Quarantine Island is home to one of the rarest shags in the world, the ‘Otago Shag‘. This was only identified in 2016 with a nesting population of about 70 birds (of less than 2500 in the World/Otago) on a rocky face above Otago Harbour.
Notes from an Island Ecology talk from Jim Fyfe
Our steadfast island is made of volcanic rock and is in the heart of Otago Harbour – a wise place for an ecologically friendly dwelling when sand is shifting around us. In this short talk I hope to erect four corner posts and start to weave a roof that will help protect the integrity of the Island’s Ecology.
First corner post: An important remnant of native bush
All who have walked around the island will have been drawn to the track through the bush remnant with its diversity of small trees and shrubs, suited to the windswept coastal environment and yet so rare now. This bush attracts the birds – bellbirds, tui, kererū, fantails. New planting strengthens and protects the integrity of this remnant.
Second post: An unmodified harbour shoreline
The edges of Otago Harbour have roads, railways and Port facilities. Areas have been reclaimed for industry and sports fields, but the shore of our Island is largely intact. Marine wildlife that rest on land are unimpeded in their use of the island, and this is demonstrated by the large proportion of the Harbour’s little shags that nest here.
Some damage has been caused by the erection of pylons for high tensile power-lines, intercepting seabirds who use the Island’s updrafts and snapping fragile wings.
Third post: A rich marine environment
An interpretation of the Māori name ‘Kamau Taurua’ is seine net. The island restricts the water flow in and out of the harbour and phytoplankton or small planktonic animals are herded past the island in strong currents. A diversity of marine species – sponges, barnacles, sea tulips, bryozoans, hydroids, brachiopods, molluscs – flourish by filtering this food from the water. Last week a dwarf minke whale was seen feeding here.
Fourth post: The island factor
Things can be different on an island. Isolation can protect a fragile species, or allow rapid adaptation in small populations. Islands can be a sanctuary from predators.
Now we have the four corner posts:
Important remnant of native bush
An unmodified harbour shoreline
A rich marine environment
The island factor
To provide a roof for our ecological dwelling the community needs to weave its stories between these posts.
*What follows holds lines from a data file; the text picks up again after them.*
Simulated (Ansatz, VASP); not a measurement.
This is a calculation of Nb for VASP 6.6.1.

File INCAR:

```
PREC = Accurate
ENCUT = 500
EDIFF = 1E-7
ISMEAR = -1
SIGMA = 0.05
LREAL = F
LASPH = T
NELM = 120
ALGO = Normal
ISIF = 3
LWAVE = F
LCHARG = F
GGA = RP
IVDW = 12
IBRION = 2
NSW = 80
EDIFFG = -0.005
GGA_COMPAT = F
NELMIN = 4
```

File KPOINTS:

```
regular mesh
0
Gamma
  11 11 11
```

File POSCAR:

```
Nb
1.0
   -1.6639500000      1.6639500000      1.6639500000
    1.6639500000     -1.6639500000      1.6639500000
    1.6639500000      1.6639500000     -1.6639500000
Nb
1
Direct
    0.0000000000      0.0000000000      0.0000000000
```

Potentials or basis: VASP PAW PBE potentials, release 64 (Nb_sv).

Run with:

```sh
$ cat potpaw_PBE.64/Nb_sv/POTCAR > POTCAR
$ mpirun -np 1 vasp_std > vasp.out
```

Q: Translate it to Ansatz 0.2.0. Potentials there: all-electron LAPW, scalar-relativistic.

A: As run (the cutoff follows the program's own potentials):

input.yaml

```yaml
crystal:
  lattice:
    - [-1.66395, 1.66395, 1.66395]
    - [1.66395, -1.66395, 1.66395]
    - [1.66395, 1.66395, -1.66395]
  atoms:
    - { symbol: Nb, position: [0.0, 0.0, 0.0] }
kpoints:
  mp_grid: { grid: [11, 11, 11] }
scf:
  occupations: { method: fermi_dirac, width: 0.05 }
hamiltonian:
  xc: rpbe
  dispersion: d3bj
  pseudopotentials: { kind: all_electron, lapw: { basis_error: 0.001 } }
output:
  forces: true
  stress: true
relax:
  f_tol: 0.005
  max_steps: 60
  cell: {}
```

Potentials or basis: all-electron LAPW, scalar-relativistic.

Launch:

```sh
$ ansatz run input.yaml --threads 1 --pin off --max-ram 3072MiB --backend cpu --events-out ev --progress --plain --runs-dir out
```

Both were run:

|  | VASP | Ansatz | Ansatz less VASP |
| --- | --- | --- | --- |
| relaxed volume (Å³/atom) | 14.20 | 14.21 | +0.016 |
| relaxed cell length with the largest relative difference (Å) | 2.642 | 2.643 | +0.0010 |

Forest restoration is already a well established activity on the island
The community is exploring the opportunities to reduce its carbon footprint and present a model for sustainable living.
The experience that the island offers to schools and youth groups, allowing escape from the overwhelming world-scale issues, and a chance to contribute locally to improvements in our island ecology is unforgettable.
Our aim is to protect this island at the heart of Otago harbour as “a cradle of possibility”.